On 4 Feb 2021, at 16:12, Antonio Leding wrote:

This may be the wrong forum for my question but I’m feeling adventurous…so here goes…

Is there any technical reason, such as infosec, to remove IMAP\SMTP from one’s network?

Generally? No.

If you're already committed to an Exchange/Office365 environment, maybe.

I am by no means an IMAP\SMTP guru but I have used them at various levels for the better part of 15+ years and my experience has been that when used properly, both protocols are perfectly secure.

Nothing is ever perfectly secure. One of the ideas often used in security is the "attack surface," which is the whole collection of exposed services and devices which might be vulnerable and could be attacked. "Reducing the attack surface" is a mostly universal security goal. The Microsoft mail environment MUST include Exchange ActiveSync (EAS) to support mobile clients and Exchange Web Services (EWS) to support everything else that can use Exchange other than Windows Outlook. Those are a mandatory part of the attack surface. EAS and EWS are much more modern and narrowly-defined protocols than the open standards, and there are no beloved antique clients that can only do some quirky old version of EWS/EAS with reduced security, as there are for the open standard protocols. It is not mandatory to support IMAP and SMTP, as long as you are willing to disappoint users who are fond of their non-MS mail clients. IMAP and SMTP are *potentially* less secure than EAS/EWS simply because they are open standards with long histories and have been evolved in a model that worships backward compatibility. They are reducible parts of the attack surface. Eliminating them removes not only a piece of the server-side attack surface, it eliminates an unknowable universe of client-side issues originating from the entire menagerie of supporting mail clients.

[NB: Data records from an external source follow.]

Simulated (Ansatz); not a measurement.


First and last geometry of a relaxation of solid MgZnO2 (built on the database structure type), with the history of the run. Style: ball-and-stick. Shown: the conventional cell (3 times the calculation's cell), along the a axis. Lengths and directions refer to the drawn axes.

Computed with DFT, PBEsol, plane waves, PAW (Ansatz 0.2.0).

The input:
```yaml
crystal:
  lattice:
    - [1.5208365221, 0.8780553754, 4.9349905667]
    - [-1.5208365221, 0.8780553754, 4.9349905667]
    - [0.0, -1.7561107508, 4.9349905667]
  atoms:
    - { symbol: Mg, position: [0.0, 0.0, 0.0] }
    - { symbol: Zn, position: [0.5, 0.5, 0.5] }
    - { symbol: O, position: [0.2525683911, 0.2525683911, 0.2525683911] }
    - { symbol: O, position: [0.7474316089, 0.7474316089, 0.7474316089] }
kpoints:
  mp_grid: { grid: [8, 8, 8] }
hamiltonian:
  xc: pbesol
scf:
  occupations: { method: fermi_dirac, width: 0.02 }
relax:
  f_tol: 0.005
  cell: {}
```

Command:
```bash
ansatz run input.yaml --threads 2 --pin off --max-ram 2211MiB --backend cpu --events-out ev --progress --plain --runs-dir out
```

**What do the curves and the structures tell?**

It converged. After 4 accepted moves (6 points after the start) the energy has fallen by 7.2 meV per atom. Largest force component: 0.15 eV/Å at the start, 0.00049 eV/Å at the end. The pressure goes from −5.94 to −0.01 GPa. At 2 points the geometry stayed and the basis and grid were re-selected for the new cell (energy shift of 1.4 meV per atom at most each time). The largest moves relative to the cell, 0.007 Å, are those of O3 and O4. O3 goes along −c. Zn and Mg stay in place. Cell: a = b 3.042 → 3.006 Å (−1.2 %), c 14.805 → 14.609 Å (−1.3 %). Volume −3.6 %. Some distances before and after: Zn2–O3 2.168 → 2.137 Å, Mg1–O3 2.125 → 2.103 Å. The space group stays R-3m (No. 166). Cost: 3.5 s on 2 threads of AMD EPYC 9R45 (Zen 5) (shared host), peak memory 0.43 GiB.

There is also the uglier issue of Microsoft having a history of insecure and/or simply dysfunctional SMTP and IMAP implementations. They are simply lousy at design and implementation of open-standard mail software. Running a server with optional protocols that the developer doesn't really want to exist and hasn't implemented well is a security risk. The MS implementations of open standards is a particularly soft part of the attack surface.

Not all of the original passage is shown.